Sum Of Two Arrays

package jan20;

import java.util.Scanner;

public class SumOf2Arrays {
    public static void main(String[] args) {
        // Create a Scanner object for input
        // TC: O(1), SC: O(1)
        Scanner sc = new Scanner(System.in);

        int size1 = sc.nextInt();
        // TC: O(1), SC: O(1)

        int[] arr1 = new int[size1];
        // TC: O(1), SC: O(size1)

        for (int i = 0; i < size1; i++) {
            arr1[i] = sc.nextInt();
            // TC: O(size1), SC: O(1) per element (already allocated)
        }

        int size2 = sc.nextInt();
        // TC: O(1), SC: O(1)

        int[] arr2 = new int[size2];
        // TC: O(1), SC: O(size2)

        for (int i = 0; i < size2; i++) {
            arr2[i] = sc.nextInt();
            // TC: O(size2), SC: O(1) per element (already allocated)
        }

        sum(arr1, size1, arr2, size2);
        // TC: O(max(size1, size2)), SC: O(max(size1, size2))
    }

    private static void sum(int[] arr1, int size1, int[] arr2, int size2) {
        int p1 = size1 - 1, p2 = size2 - 1, p3, carry = 0;
        // TC: O(1), SC: O(1)

        int[] ansArr = new int[size1 > size2 ? size1 + 1 : size2 + 1];
        // TC: O(1), SC: O(max(size1, size2) + 1)

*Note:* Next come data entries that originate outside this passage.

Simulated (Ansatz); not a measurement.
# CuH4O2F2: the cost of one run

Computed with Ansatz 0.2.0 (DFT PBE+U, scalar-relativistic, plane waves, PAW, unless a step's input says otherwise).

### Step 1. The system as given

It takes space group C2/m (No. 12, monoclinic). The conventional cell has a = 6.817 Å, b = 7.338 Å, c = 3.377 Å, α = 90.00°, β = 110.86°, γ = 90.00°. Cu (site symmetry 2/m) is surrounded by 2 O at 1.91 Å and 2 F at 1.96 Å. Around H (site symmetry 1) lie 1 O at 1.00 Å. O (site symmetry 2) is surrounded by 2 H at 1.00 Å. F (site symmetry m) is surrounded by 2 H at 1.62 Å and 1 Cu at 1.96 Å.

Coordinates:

        p3 = ansArr.length - 1;
        // TC: O(1), SC: O(1)

        while (p3 > 0) {
            // Loop runs O(max(size1, size2)) times

            int sum = (p1 >= 0 ? arr1[p1] : 0) + (p2 >= 0 ? arr2[p2] : 0) + carry;
            // TC: O(1), SC: O(1)

            ansArr[p3] = sum % 10;
            // TC: O(1), SC: O(1)

            carry = sum / 10;
            // TC: O(1), SC: O(1)

            p1--;
            p2--;
            p3--;
            // TC: O(1) each
        }

        if (carry > 0) ansArr[p3] = carry;
        // TC: O(1), SC: O(1)

        for (int i : ansArr){
            System.out.print(i + "");
            // TC: O(max(size1, size2)), SC: O(1) per element print
        }
    }
}

Case
Time Complexity
Space Complexity
1-line Explanation
Best Case
O(max(size1, size2))
O(max(size1, size2))
Always need to add all digits even if one array has mostly zeros.
Average Case
O(max(size1, size2))
O(max(size1, size2))
Typically process all digits with some carries happening.
Worst Case
O(max(size1, size2))
O(max(size1, size2))
Maximum possible carries (like 999 + 1) but still proportional to number of digits.

✅ Summary in simple words:
Time always depends on the larger array size, because addition needs to touch every digit once.
Space always depends on the size of the bigger array +1 (for possible carry at the most significant digit).